The perfect moment came today when I was summoning my willpower to get up during Jack's nap and do some dinner prep. My plan had been to make pork meatballs and peanut sauce for lettuce wraps. I have insane quantities of butterhead lettuce coming out of the garden at the moment, and I figured if I can convince the kids that lettuce wraps are just like tacos (except for the fact that they're green and, you know, vegetable matter), I could get through a couple of heads in one meal.

I decided to make the meatballs because I only have ground pork at the moment, and I thought it would be more palatable to them in meatball form. Not to mention much less messy to eat.

While I was contemplating the making of the meatballs and peanut sauce, Charlie and Cubby came inside and commenced to sprawling around in the living room in the universal pose of bored children everywhere.

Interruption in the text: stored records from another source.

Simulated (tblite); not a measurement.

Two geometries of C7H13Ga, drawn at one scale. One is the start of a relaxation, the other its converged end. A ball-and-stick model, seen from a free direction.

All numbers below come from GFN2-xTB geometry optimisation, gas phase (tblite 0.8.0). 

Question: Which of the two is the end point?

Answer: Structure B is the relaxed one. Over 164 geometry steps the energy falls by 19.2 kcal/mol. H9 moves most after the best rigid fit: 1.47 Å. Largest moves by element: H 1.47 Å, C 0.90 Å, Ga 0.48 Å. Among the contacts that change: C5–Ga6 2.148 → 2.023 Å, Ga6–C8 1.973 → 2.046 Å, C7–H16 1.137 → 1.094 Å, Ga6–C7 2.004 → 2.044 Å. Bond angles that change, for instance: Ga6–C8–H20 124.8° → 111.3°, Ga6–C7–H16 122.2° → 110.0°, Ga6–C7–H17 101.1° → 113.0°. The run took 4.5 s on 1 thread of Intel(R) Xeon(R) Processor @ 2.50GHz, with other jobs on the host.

So I asked them if they wanted to help me make meatballs.

Of course they did.

They watched me mince up some green shallots--a couple green shoots of the shallot plants in the garden, which was my substitution for green onions-- and add all the ingredients (all of which I totally made up with no recipe) to the bowl with the pork as I explained about binding meat together with bread crumbs and eggs. They attempted and failed to crush the garlic in the garlic press. They smelled the soy sauce and ginger powder I added to the mixture, Cubby with relish, Charlie with distaste. Predictably.

And then they got to squish raw meat with their hands. Rad.

They did fairly well rolling the meatballs, although I had a hard time keeping them from smearing raw pork filth all over as they reached into the bowl together and over each other to put the meatballs on the baking pan.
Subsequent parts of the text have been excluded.